Last month our summer travels took my partner, Merv, and me to Zambia to
visit our daughter Jane Wallis who is a PeaceCorps health care worker. Together
we went on the requisite safaris and saw extraordinary wildlife, but the most
impactful part of our trip was the visit to Jane's village where she has been
living and working for the past 14 months.
Jane’s village is deep in Southern Province, an hour from the town of Choma.
The village is off a bumpy dirt road amidst fields and brush, and consists of several groupings of huts - each grouping belonging to a family - and all within a stone’s throw of each other.
Jane resides in her own brick hut, no larger than a typical bedroom, with a door and one small window. She also has her own chimbuzi (better known as an outhouse) and chisambilo or bathing shelter, both a short walk from her hut.
Her host family lives next door in a similarly sized hut - except that it houses four people - her host mother and father, their nephew and their youngest son Junior.
The chikuta, an open-air thatched shelter, is where all cooking occurs over a wood fire - the main dish being a thick sticky cornmeal concoction called nshima. Nshima is the staple at all meals, and the children are unfamiliar with the concept of having any variety when they eat.
A second nearby thatched structure is where eating and socializing occurs. The meal begins with the washing of hands with water poured from a pitcher held over a bowl. This water is in turn dumped into the garden – nothing goes to waste. The nshima is shared from a communal platter, taken with your hands and molded into a round hunk, which is then eaten with a "relish". Relish is typically sautéed rape or cabbage, Zambia’s two staple vegetables. Jane’s “family” slaughtered three Guinea fowl in honor of our arrival, but this was a luxurious, generous and costly “gift.”
No one in the village owns a car. They walk, bicycle or hitch-hike to get around. There is neither running water nor electricity so all activity starts at dawn and concludes at dusk. Precious water – for cooking, bathing, clothes-washing, drinking - is collected 2 kilometers away at the borehole. ids manage to transport two 50-gallon containers strapped to the back of a bicycle IF they are fortunate enough to own one. Women balance water jugs atop their heads. The borehole is also a center for socializing while waiting your turn at the water pump.
Dinner dishes are washed by hand with water from a jug, and laid atop a wooden rack to be dried by the sun. Clothes are scrubbed by hand and hung out on lines to dry, but beware as lone cows enjoy chewing shirts and trousers.
Guinea fowl, goats, chickens, roosters, dogs, cats and a solitary pig run free. At dusk, herds of cattle trudge by in a well-ordered line heading home to retire for the evening.
Dozens of locals stopped by during our stay to welcome us and talk for hours. Many spoke English and we enjoyed learning about their lives and the then upcoming Zambian presidential election which they take very seriously. They also had opinions about our election madness.
While Jane speaks the native language Tonga, she is encouraged by the mothers to speak English so the children can learn. Before bedtime, Jane tells them fairy tales in English with one of the older girls, Jatrine, translating to Tonga. The little girls loved the colorful ribbons that adorned the gifts we brought for Jane, tying them in their hair and posing happily for photos. A box of Tootsie Roll pops made for a special treat.

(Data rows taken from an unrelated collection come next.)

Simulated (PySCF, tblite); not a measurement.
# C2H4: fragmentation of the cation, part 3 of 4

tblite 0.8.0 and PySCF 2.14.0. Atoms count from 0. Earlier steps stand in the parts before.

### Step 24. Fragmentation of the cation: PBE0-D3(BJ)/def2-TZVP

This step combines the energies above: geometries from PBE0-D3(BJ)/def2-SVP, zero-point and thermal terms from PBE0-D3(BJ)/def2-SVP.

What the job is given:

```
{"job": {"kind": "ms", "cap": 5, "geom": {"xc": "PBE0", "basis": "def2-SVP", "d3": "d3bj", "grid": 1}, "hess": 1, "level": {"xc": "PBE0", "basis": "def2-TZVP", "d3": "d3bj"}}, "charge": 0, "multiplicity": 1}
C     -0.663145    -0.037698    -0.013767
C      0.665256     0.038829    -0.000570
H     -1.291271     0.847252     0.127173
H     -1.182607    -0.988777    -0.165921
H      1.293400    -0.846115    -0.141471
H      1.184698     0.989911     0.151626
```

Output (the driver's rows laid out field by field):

The entire extended family, young and old, clamored for us to snap their photos. They were overjoyed at seeing the result on the camera screen. With no mirrors to hand, this was the way they could actually see what they looked like.
The smiling children of all ages play together; volleyball, soccer, tree climbing. They share a single coloring book - with one child coloring one page and a second coloring the one opposite, then passing the book to the next pair of kids. Simple pleasures.
Junior, the son of Jane’s host family, proudly shows us his menagerie of 30 small cows and elephants he has sculpted with dirt and water and spittle. From somewhere he has found a small toy axle with wheels to which he attached a length of cord to create a cart for two of his mud cows. He plays with them for hours on end.
An existence so foreign from our lightning fast pace in NYC where emails must be returned in split second fashion and phone calls scheduled in order to fit into each other's over-scheduled schedules. Tick tock. Chop chop. Not enough time to do it all. But is there? The trip has made me take stock. What is the nature of happiness? Is a slower existence more rewarding? If we allow space to reflect and just be, do we eliminate anxiety and stress? If we don't know we are missing something, would we miss it? There are no snap answers but our time in Zambia caused me to pause and realize how circumstance has landed me in this time and in this place of privilege and plenty. And that even so, there are still lessons to be learnt from a small group of people in a village halfway around the world in a place where the sun provides the only light.